The exact opposite, I believe, is the true line of progress. We are of two sexes: and in healthy diversity of sex, pushed to its utmost, lies the greatest strength of all of us. Make your men virile: make your women womanly. Don't cramp their intelligence: don't compress their waists: don't try to turn them into dolls or dancing girls: but freely and equally develop their feminine idiosyncrasy, physical, moral, intellectual. Let them be healthy in body: let them be sound in mind: if possible (but here I know even the most advanced among them will object), try to preserve them from the tyranny of their own chosen goddess and model, Mrs. Grundy. In one word, emancipate woman (if woman will let you, which is more than doubtful), but leave her woman still, not a dulled and spiritless epicene automaton.

That last, it is to be feared, is the one existing practical result of the higher education of women, up to date. Both in England and America, the women of the cultivated classes are becoming unfit to be wives or mothers. Their sexuality (which lies at the basis of everything) is enfeebled or destroyed. In some cases they eschew marriage altogether—openly refuse and despise it, which surely shows a lamentable weakening of wholesome feminine instincts. In other cases, they marry, though obviously ill adapted to bear the strain of maternity; and in such instances they frequently break down with the birth of their first or second infant. This evil, of course, is destined by natural means to cure itself with time: the families in question will not be represented at all in the second generation, or will be represented only by feeble and futile descendants. In a hundred years, things will have righted themselves; but meanwhile there is a danger that many of the most cultivated and able families of the English-speaking race will have become extinct, through the prime error of supposing that an education which is good for men must necessarily also be good for women.

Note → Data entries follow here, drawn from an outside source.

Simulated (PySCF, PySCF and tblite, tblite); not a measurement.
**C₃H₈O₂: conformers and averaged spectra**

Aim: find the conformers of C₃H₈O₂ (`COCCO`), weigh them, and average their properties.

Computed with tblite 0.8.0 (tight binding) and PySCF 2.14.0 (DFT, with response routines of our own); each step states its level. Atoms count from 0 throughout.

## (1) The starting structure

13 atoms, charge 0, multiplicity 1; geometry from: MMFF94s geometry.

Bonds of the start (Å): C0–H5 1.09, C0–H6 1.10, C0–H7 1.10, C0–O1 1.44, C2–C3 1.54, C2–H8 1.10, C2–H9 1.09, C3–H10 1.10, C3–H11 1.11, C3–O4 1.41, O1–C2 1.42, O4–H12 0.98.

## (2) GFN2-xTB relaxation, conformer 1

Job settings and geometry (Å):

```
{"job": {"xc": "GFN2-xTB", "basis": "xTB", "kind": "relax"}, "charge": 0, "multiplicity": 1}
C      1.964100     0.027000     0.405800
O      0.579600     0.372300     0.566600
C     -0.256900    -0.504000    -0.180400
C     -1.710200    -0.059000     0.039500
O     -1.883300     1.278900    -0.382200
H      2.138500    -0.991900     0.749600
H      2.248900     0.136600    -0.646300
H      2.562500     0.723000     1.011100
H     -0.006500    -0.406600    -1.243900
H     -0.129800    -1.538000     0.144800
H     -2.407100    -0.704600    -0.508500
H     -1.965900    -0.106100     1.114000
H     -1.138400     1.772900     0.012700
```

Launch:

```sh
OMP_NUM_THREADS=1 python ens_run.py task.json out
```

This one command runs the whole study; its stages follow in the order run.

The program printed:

I said just now that many women at present eschew marriage, and that this shows a weakening of wholesome feminine instinct. Let me hasten to add, for fear of misconception—I mean, of course, if they eschew it for want of the physical impulse which ought to be as present in every healthy woman as in every healthy man. That independent-minded women should hesitate to accept the terms of marriage as they now and here exist, I do not wonder. But if they have it really at heart to alter those terms, to escape from slavery, to widen the basis of the contract between the sexes, to put the wife on a higher and safer footing, most sensible men, I feel sure, will heartily co-operate with them. As a rule, however, I observe in actual life that "advanced" women are chary of either putting forward or accepting modifications in this matter. They dread the frown of their Grundian deity. They usually content themselves with vague declamation and with erecting female celibacy into a panacea for the ills that woman is heir to, while they refuse to meddle at all in definite terms with the question of marriage or its substitute in the future. While denouncing loudly the supremacy of man, they seem ready to shake off that supremacy only for the celibate minority of their sex, without attempting to do anything for the married majority.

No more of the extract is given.